Application of the open justice principle: criminal court and Family Law Act 1996
An immediate question which arises in relation to the bill is whether all proceedings which involve allegations of domestic abuse should be heard in open court, as they will be if based on a criminal charge; or will they, as in family proceedings, be heard in secret (see Clibbery v Allan (below))? The privacy of family courts hearings is defined by Family Procedure Rules 2010 (FPR 2010) rr 10.5 (for domestic violence proceedings) and 27.10 (for the vast majority of other family proceedings covered by FPR 2010. The term the rule-makers use is ‘private’
It will be assumed that this question arises – now – in parallel criminal and family proceedings on the same facts. The accused (AA) and the main witness for the prosecution in criminal proceedings are the same as the respondent and alleged victim (ie applicant) in the family proceedings. The facts are the same in each set of proceedings.
As the law now stands almost all family proceedings injunctions, for non-molestation and occupation (of the party’ and their children’s former home) orders are dealt with under Family Law Act 1996 (FLA 1996) Part 4. (It is intended that Part 4 be revoked by the bill. FLA 1996 Part 4 cases count as proceedings under FPR 2010.) It is said by FPR 2010 r 27.10 that all such cases are to be heard in ‘private’.
By contrast criminal proceedings will be heard by magistrates or a jury in open court. The hearing in family proceedings – judging by the rules, is to be in secret (or ‘private’). That is said to be the law, now (see eg Transparency in the family courts by Doughty et al (2018)). At Transparency para 2.148 seems to accept without question what FPR 2010 rr 10.5 and 27.10 says, without any reflection on the powers (vires) of Family Procedure Rules Committee who made those rules.
The assumptions on which the Transparency book is based are unlikely to represent the law, despite what the rules say. Unless children are involved, there seems no logic in saying that in one court on the same facts a defendant should be tried in open court; but that in proceedings under family law rules any trial should be secret. Logic or not, the law also denies that domestic abuse proceedings should, as a default proposition, be heard in secret.
Open justice: a common law principle
What is to be heard in open court is defined by the common law, probably going back to medieval times, certainly to the period immediately after the Puritan Revolution. This is explained by the House of Lords in Scott & Anor v Scott [1913] UKHL 2, [1913] AC 417. Secrecy – hearings in ‘chambers’ – was guaranteed then only for children proceedings, for hearings concerning ‘lunatics’ and where publicity of hearing might destroy the point of the trial (eg for patents). Scott was a family case; but one – nullity – where their Lordships seemed astonished that anyone could contemplate a hearing other than in public.

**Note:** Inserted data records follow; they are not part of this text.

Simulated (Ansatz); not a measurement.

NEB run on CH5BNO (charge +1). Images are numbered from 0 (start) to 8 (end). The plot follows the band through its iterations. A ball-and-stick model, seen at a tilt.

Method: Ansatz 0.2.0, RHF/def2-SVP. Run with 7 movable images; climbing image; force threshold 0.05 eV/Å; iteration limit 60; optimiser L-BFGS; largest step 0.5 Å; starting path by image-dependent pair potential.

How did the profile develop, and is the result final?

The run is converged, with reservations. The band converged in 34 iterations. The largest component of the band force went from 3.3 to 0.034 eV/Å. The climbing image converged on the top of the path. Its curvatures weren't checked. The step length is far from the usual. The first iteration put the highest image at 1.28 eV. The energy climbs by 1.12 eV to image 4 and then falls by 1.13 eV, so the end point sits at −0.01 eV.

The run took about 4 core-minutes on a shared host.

The common law can only be changed by a higher court decision, or by Act of Parliament. The open justice principle has been immune to date from statutory intervention.
However, things have moved on since Scott: national security and confidential information of a party has been added. The common law secrecy/privacy list is best summarised now by CPR 1998 r 39.2(3) which is as follows:
General rule – hearing to be in public
(3) A hearing, or any part of it, may be in private if –
(a) publicity would defeat the object of the hearing;
(b) it involves matters relating to national security;
(c) it involves confidential information (including information relating to personal financial matters) and publicity would damage that confidentiality;
(d) a private hearing is necessary to protect the interests of any child or protected party;
(e) it is a hearing of an application made without notice and it would be unjust to any respondent for there to be a public hearing;
(f) [not relevant]; or
(g) the court considers this to be necessary, in the interests of justice.
This list is reproduced almost word-for-word in relation to open court divorce etc hearings (FPR 2010 r 7.16(3); so the FPR 2010 rule-makers are well aware of CPR 1998 r 39.2(3).
A court rule cannot create law
The next legal principle has been described as ‘trite’ law – ie obvious (see eg Jaffray v The Society of Lloyds [2007] EWCA Civ 586, [2008] 1 WLR 75 referring to British South Africa Co v Companhia de Mocambique [1893] AC 602 per Lord Herschell LC at 628). It is that a rule cannot create or change the law (unless Parliament says). This was explained by Lady Hale in Dunhill v Burgin (Nos 1 and 2) [2014] UKSC 18, [2014] 1 WLR 933 as follows:
[27] Neither the Rules of the Supreme Court nor the Civil Procedure Rules can change the substantive law unless expressly permitted so to do by statute: see Re Grosvenor Hotel Ltd (No 2) [1965] Ch 1210 [per Lord Denning MR].
Rules exist only to regulate the law, save where Parliament says a rule can change a law. FPR 2010 are made under powers given to Family Procedure Rules Committee under Courts Act 2003 ss 75-76; and I can see no power to create law there (only in one case to ‘modify’ rules of evidence).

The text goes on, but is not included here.